We are sometimes told to differentiate between desires and needs. However, just an intellectual differentiation is not enough. Sometimes, our desires are misdirected expressions of our needs.

For example, we may crave food not because we find food irresistibly tasty, but because it may be our default source of relief amidst loneliness.

The need for relationships is a valid and healthy need. When we identify this particular need and address it effectively, then the desire for eating will just subside.

When we practice bhakti, some of our desires disappear easily and we attribute that to bhakti’s higher taste. That disappearance may not occur if we were indulging in a desire less for pleasure and more for comfort. We need to address that need in some devotional way. Otherwise that desire for food will resurface.

The Bhagavad-gita (14.11) states that in the mode of goodness, our inner world gets illumined and we can identify the needs underlying our cravings. Through such a spiritually illumined way of addressing our need for comfort, we will be able to give up that desire effectively. Without such redirection, we may make resolutions and court frustration because of our inability to stick to those resolutions. But simply berating ourselves for our poor willpower will not solve the problem because the issue is not of inadequate willpower – it is of misdirected need.

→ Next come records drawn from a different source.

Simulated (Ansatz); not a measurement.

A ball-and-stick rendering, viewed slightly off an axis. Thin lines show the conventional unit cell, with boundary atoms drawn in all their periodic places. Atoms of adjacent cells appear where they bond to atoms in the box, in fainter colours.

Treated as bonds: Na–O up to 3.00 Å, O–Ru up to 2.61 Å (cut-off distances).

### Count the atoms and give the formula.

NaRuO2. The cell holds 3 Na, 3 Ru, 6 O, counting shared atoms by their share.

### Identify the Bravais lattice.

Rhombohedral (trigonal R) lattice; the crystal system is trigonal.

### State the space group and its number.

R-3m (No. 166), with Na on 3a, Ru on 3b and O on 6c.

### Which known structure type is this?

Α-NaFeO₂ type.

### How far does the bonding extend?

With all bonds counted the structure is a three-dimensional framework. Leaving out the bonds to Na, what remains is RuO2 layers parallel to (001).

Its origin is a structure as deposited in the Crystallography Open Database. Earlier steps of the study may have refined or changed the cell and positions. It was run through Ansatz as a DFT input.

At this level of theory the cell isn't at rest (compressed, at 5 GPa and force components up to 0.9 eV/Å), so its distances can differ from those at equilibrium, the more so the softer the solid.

Often when we practice bhakti, we may still be misdirected by our conditionings to fulfill our needs in unhealthy ways. Still, the bhakti practice purifies us and raises our consciousness to the mode of goodness whereby knowledge about our inner world becomes more readily accessible to us. Then we can address our healthy needs in a healthy way and thereby conquer the unhealthy desires that were unhealthy expressions of those healthy needs.